The Grasser Racing Lamborghini driver was given a 10-place grid penalty when it was discovered that his team had "used a wrong set of tyres", per the steward's report, in second practice on Friday due to mixing up the tyre barcodes.
Bortolotti elected to use only a single set of tyres in the 20-minute qualifying session, which yielded the sixth-fastest time, and he started on the same set to save the remaining two sets from his allocation.
Stuck in traffic in the early laps on a track where overtaking is difficult in GT3 machines, the Lamborghini factory driver said he was making a conscious effort to save his tyres to unleash the car's potential in clear air once the cars ahead of him pitted.
His comparable pace with cars that had already changed tyres allowed Bortolotti to rejoin seventh after his lap 22 stop, and he made rapid progress on a brand-new set in the closing stages - when his early-stopping rivals were on ageing rubber - to secure third with a late pass on Porsche's Thomas Preining.
"It was crucial to manage the tyres in the beginning because I knew I have to go really long," he said.
"As soon as everybody pits, I needed still the performance in the tyres in order to keep the pace up, hoping for anything else happening.
"Maybe they are fighting in the pack, because everybody has pitted together, then I have a free track in order to gain some spots and the race really got towards us."
Bortolotti was the only driver to make the alternate strategy of a long first stint work, as most elected to pit early and conserve their positions.
The Italian explained that he "never expected to be able to fight for a podium today honestly from P16" and attributed his progress entirely to the Grasser team's strategy.
"In the first stint I had no chance to overtake, I did the full stint behind a Ferrari, so I think we gained everything with strategy in the end," he said.
"We made the call to have this set of tyres, and I think that in these temperatures on this track makes a huge difference."
Quickly negotiating Grasser teammate Clemens Schmid, who finished sixth, at the second Rivazza was key in allowing Bortolotti to push on after Kelvin van der Linde and Preining.
Asked by Motorsport.com for his thoughts on that move into the second Rivazza, Bortolotti said: "I think the way I closed the gap it was quite clear that I was faster than him in that moment.
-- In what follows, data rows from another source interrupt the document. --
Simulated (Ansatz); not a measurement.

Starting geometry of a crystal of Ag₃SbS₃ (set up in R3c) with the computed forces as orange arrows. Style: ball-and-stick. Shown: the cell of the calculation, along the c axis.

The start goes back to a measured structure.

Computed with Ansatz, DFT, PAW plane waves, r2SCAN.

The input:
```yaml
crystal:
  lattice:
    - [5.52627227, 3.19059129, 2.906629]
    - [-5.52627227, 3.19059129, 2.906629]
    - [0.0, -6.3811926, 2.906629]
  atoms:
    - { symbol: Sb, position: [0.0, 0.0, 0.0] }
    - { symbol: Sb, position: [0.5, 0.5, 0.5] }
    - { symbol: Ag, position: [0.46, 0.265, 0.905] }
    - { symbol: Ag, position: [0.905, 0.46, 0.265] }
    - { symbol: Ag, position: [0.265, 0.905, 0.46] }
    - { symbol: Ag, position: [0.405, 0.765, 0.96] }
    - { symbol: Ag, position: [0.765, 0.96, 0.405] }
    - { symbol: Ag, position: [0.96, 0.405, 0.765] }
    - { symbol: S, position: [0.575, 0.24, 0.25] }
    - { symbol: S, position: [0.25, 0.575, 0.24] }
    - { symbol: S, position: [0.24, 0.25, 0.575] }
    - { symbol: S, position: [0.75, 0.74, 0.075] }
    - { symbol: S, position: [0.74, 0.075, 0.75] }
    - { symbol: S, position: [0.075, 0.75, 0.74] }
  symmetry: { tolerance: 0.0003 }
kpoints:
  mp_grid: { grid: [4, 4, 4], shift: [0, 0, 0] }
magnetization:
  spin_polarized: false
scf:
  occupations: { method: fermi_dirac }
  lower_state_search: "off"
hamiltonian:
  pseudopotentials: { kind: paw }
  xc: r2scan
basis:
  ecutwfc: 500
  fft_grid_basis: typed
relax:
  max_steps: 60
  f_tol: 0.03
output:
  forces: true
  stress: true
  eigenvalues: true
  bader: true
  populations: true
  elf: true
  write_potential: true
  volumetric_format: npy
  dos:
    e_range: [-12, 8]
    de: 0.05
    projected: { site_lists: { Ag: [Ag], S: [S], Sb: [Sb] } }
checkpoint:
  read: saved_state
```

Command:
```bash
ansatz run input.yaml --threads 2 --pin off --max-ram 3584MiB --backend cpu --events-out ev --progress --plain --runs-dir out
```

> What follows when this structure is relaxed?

"Clemens is a clever guy and he wants to bring those points home without losing too much time fighting and maybe crashing two cars of the team.
"If we would have had a big fight, it could have been first a bad outcome for both and 99% of a chance I would have passed him anyway.
"So I think we were both clever there and it was the maximum for also not to fight too much."
The result moved Bortolotti to within three points of standings leader and BMW driver Sheldon van der Linde.